The Dominion case began in 2015, when the Sierra Club sued the utility under the CWA, which prohibits the unauthorized discharge from any "point source" of pollution into navigable waters.
The group argued that coal ash ponds at Chesapeake qualified as the point source, since arsenic leached into groundwater from there, eventually entering the navigable waters of Elizabeth River and Deep Creek.
A U.S. district court in Virginia agreed with the Sierra Club, finding Dominion liable for CWA breaches. But on Wednesday, the 4th Circuit reversed that decision, saying that the "simple causal link" between the groundwater pollution and arsenic found in navigable waters "does not fulfill the Clean Water Act's requirement that the discharge be from a point source."
The 4th Circuit ruled earlier this year that groundwater pollution can fall under CWA protections if there is a "direct hydrological connection" with pollution in navigable waters. In the Dominion case, judges said that connection does not exist because arsenic seeped into groundwater diffusely, and that pollution was a "generalized, site-wide condition that allowed rainwater to distribute the leached arsenic widely into the groundwater of the entire peninsula."
"Thus, the landfill and settling ponds could not be characterized as discrete 'points,' nor did they function as conveyances," the court wrote. "Rather, they were, like the rest of the soil at the site, static recipients of the precipitation and groundwater that flowed through them. Accordingly, we conclude that the court erred in finding that the landfill and ponds were point sources as defined in the Clean Water Act."
Instead of the CWA, the court said this type of groundwater pollution "falls squarely within the regulatory scope" of the Resource Conservation and Recovery Act (RCRA). That law is the foundation of the nation's first federal regulations on coal ash, finalized during the Obama administration, but it is also the subject of legal uncertainty.

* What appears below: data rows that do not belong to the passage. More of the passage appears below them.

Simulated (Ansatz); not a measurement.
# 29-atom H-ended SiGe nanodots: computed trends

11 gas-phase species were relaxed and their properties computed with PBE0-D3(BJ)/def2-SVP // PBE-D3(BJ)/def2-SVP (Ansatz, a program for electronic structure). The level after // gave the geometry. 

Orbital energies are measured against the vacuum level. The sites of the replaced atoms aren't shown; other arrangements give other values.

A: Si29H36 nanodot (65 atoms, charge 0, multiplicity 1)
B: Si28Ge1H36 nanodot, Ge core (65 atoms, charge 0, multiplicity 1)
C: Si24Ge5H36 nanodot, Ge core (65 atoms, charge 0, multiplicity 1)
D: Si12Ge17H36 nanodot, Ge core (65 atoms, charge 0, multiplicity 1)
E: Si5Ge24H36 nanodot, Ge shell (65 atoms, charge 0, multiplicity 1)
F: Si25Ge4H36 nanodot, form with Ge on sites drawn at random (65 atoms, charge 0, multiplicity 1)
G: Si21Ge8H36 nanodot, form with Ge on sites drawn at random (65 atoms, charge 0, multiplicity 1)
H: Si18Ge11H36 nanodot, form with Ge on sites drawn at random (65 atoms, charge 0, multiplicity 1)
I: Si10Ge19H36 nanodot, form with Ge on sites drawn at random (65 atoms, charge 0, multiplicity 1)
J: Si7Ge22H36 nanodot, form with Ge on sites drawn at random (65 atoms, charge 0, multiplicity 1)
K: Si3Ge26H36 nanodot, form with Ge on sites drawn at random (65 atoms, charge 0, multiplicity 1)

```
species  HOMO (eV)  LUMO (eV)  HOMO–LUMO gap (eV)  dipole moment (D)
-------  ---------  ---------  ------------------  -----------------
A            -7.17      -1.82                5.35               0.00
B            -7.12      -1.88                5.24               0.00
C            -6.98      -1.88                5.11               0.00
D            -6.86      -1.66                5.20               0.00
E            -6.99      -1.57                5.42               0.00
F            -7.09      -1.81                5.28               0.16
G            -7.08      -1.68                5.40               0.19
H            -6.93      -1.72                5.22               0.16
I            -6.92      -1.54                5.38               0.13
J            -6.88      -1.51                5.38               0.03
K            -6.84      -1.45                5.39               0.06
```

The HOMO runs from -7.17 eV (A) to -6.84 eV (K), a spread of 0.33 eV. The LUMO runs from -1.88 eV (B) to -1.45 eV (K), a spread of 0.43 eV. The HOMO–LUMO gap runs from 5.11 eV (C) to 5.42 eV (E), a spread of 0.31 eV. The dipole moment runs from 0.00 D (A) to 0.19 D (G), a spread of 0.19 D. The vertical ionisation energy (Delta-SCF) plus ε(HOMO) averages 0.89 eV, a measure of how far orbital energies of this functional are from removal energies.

In July, the Environmental Protection Agency announced it would roll back the rule following a court challenge from utility companies, giving states the authority to set disposal standards. But then, in a different case decided in August, the D.C. Circuit Court ruled that the original, Obama-era rule was not protective enough. The decision is likely to be used by environmental groups as fodder for their legal challenges against the regulatory rollback.